Unsupervised Learning for Generative Models:
Unsupervised learning aims to maximize the probability of a generative model generating sensory input. This approach focuses on modeling input structure rather than input-output relationships. Generative models can be energy-based (like Boltzmann machines) or causal models made of idealized neurons.

Historical Antipathy towards Probability in AI:
In the 1970s and early 1980s, probability was widely rejected in AI. Discrete symbol processing was favored, with the introduction of probabilities seen as contaminating. Patrick Henry Winston’s AI textbook exemplified this anti-probability sentiment.

Historical Perspective on AI and Probabilities:
John von Neumann predicted that theories of computation would align with thermodynamics, particularly Boltzmann’s work. Probabilities entered AI via graphical models, combining graph theory and probability theory.

Graphical Models:
Graphical models represent variable dependencies using discrete graphs. Belief nets are directed acyclic graphs with sparsely connected nodes, allowing efficient inference algorithms. Belief nets enable inference (determining unobserved variables) and learning (adjusting interactions to better generate training data).

Relationship Between Graphical Models and Neural Networks:
Early graphical models relied on experts for graph structure and conditional probabilities. Neural networks focused on learning, not interpretability or sparse connectivity. Neural network versions of belief nets, such as Boltzmann machines and sigmoid belief nets, exist.

Boltzmann Machines:
Boltzmann machines are energy-based generative models with binary stochastic neurons and symmetric connections. Learning in Boltzmann machines is challenging, especially with multiple hidden layers.

Sigmoid Belief Nets:
Sigmoid belief nets are causal models with binary stochastic neurons and directed acyclic graphs. Generating samples in sigmoid belief nets is straightforward compared to Boltzmann machines. Learning in sigmoid belief nets is difficult, and future videos will discuss methods for addressing this challenge.

Learning Sigmoid Belief Nets:
Sigmoid belief nets are locally normalized models, so learning is easier compared to Boltzmann machines. Unbiased distribution over hidden units is hard to achieve due to the “explaining away” phenomenon.

Explaining Away:
Judea Pearl’s “explaining away” phenomenon explains why inferring posterior distribution over hidden causes is difficult. The number of possible patterns of hidden causes is exponential, making sampling from the posterior challenging.

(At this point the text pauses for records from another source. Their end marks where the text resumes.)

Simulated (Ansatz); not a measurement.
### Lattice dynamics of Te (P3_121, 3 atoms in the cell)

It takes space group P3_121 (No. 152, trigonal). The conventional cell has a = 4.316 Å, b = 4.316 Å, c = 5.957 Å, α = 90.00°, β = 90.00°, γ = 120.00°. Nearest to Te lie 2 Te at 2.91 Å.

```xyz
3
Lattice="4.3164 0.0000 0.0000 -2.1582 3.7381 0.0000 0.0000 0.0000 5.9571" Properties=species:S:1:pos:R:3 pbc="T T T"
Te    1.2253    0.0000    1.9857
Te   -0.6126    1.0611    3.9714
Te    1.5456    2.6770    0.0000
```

Maximum Likelihood Learning Rule:
Learning in sigmoid belief nets involves maximizing the log probability of the inferred binary state of a unit given the inferred binary states of its parents. The learning rule is local and simple, involving adjusting weights based on the state of the parent units and the difference between observed and inferred binary values.

Sampling from the Posterior:
Sampling from the posterior over hidden nodes is difficult due to “explaining away.” Explaining away causes anti-correlation between hidden causes when an effect is observed.

Deep Sigmoid Belief Nets:
Learning deep sigmoid belief nets with millions of parameters is challenging. The network has multiple layers of hidden units, making sampling even more difficult.

Challenges in Learning Deep Belief Nets:
The posterior distribution over the first layer of hidden variables is not factorial, leading to correlations between them even in the prior due to higher layers. To learn the weights between the first hidden layer and the data, one needs to know the posterior in the first hidden layer or an approximation to it. Computing the prior term involves integrating out all the hidden variables in higher layers, making it computationally complex.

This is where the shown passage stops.